Search code examples
open-sourcelicensing

Which license to choose for PHP library for chargeable, patented work?


I have developed a PHP library which is a wrapper to our API.

Patents: The services rendered through the API are covered by patents and anyone using the library may be charged subject to usage crossing certain limits. The license must not grant anyone using the library any patent license.

How Free? Although the library is free, can be copied and distributed unmodified under the same name as much as it can be, usage will be charged depending on limits. In the event of non-payment, the services facilitated by the library will be disrupted.

Modifications & Redistribution: Although anyone is free to review, debug & modify the library, it is desired that modifications to the library are not released under the same name or seek to represent the original and intended library released by us.

Included libraries: The library we are providing uses PHPSecLib & SSS(Shamir's Secret Sharing) library by Kenny Millington. PHPSecLib is released under the MIT license & SSS is under GPLv3 or later.
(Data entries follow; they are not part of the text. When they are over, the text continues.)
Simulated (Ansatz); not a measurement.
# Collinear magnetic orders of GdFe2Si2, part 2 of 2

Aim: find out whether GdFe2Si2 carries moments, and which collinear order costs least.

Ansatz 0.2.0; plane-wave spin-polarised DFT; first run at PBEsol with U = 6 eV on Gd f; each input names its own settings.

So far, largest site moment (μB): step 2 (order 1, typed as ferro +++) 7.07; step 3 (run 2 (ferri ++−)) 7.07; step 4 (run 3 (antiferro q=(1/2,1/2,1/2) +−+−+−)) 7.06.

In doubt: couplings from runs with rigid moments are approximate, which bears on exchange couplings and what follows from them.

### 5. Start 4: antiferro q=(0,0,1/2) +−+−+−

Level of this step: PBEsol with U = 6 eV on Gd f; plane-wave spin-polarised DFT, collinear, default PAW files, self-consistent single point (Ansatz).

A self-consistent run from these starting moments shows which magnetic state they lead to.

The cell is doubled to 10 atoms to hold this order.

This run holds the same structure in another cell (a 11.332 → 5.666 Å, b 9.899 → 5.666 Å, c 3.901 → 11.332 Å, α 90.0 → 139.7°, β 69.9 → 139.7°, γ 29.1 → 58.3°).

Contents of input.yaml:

In view of all this, which license should I choose?


Solution

  • Patents:

    How Free?

    A lot of API libraries are like that. The library is free but the service the API is utilizing isn't. See, for example, Google AdWords API PHP Client. It's Apache licensed which, in turn, is GPL compatible.

    Modifications & Redistribution:

    That's a problem. The PHP License has a similar restriction and as such it isn't GPL compatible. Of course if you don't care about GPL compatibility...

    Included libraries:

    The MIT license is pretty liberal and let's you do pretty much anything. GPLv3, however, is not. If you use GPLv3 code your license is going to need to be GPL compatible and with the restrictions you're wanting to impose it sounds like it's not going to be. My recommendation: maybe rewrite SSS? Compared to phpseclib it looks like an extremely small codebase.